You’re probably noticing a theme if you regularly make my recipes. As much as the core recipe needs to be good, it is the added last-minute extras that transform it into something amazing. This roast butternut squash soup is no different. At this time of year the internet is exploding with butternut squash and pumpkin soup recipes, as it should. Do yourself a favour and make this roast butternut squash soup, and add the toppings – they make all the difference. The salt of the cheese and the fire of the chilli along with the citrussy freshness of the coriander balances the sweet silkiness of the soup perfectly.
And if you’re making this for fussy family members, just put bowls of the various toppings on the table and let them add what they will eat to their portion.
Roast butternut squash soup is perfect for batch cooking and freezing
You might as well make a huge batch of this and freeze it in individual portions for future lunches and dinners. One lot of cooking, one lot of mess and lots of easy meals is my favourite way to cook.
Why I roast first
Roasting the squash for this roast butternut squash soup concentrates the flavour as it forces some of the water out and caramelises the sugars within it to give you a much more robust flavour. I often roast my squash in the evening while I’m making dinner, use a little bit with my dinner (it is amazing stirred into pasta or curry) and then keep the rest to add to soup the next day. Just transfer it to a bowl and cover it in the fridge if you’re leaving it for the next day. Push yourself to let it cook longer than you think you should. The dark brown bits are what makes the flavour of the soup so good.

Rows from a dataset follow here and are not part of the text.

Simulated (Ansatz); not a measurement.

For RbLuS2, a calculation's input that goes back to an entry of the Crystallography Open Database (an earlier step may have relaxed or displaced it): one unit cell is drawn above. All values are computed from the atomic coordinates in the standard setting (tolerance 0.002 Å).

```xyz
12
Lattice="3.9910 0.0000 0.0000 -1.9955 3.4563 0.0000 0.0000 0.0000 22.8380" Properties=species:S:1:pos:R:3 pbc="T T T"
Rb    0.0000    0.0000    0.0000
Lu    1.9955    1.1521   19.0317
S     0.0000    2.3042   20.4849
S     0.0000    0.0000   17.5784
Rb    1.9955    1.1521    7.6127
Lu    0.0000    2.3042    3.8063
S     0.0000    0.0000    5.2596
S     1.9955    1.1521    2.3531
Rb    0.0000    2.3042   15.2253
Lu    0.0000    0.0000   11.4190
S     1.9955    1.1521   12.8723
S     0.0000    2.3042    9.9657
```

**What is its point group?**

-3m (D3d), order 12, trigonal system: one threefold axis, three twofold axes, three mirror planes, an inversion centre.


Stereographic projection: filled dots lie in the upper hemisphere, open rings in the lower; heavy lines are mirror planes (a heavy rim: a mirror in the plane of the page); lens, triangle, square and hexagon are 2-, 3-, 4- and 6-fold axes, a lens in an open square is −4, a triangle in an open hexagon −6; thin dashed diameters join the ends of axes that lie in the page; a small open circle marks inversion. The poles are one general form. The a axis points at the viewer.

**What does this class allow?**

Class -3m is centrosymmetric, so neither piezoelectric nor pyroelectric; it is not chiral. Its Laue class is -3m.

Stop peeling! – how to prep your squash safely
So many people think you need to peel butternut squash, and I think that’s what puts people off. It would put me off for sure. But when you roast it, with the skin on, the skin is sticky and delicious and keeps all those precious nutrients inside. And you’re saving time, reducing the risk of a knife injury and not throwing any any of your hard earned money either! I’ve posted a video below to show you how best to chop your squash safely.
I’m increasingly using English grown, cold-pressed rapeseed oil since I moved back to England this summer. It stands up better to high temperatures than olive oil. It also has much higher levels of omega 3s than any other vegetable oil. The closest US equivalent is Canola oil but be careful about picking one that is non GMO if you’re stateside, or just use olive oil.
Find more of my soup recipes here.
Roast butternut squash soup ingredients
(makes 6-8 servings)
2 large butternut squash
2 large red onions
1 and a half tablespoons cold-pressed rapeseed oil or olive oil, some for roasting the squash and some for frying the onion
Around 1200ml (5 US cups) of the best quality vegetable or chicken stock you can find, warmed (obviously use vegetable stock if you are serving this to vegetarians!). Homemade is the best (my recipe for it is here) or in the UK I like the Kallo organic cubes. In the US, Better Than Bouillon paste
1 tablespoon fennel seeds
sea salt to taste
roughly chopped coriander leaves (cilantro), sliced red chilli, crumbled feta, toasted pumpkin seeds
You can buy my essential kitchen equipment through this post. Just click on the link and you can add the item straight into your Amazon cart to buy later (you may need to double click on a phone or tablet). If a price is shown in dollars and you are in the UK, it will take you through to the Amazon UK item in pounds once you put it in your cart. I’ve spent years testing my favourite bits of equipment so rest-assured that whatever I recommend is the best tool for the job and will give you great results without cluttering your kitchen with unused tools.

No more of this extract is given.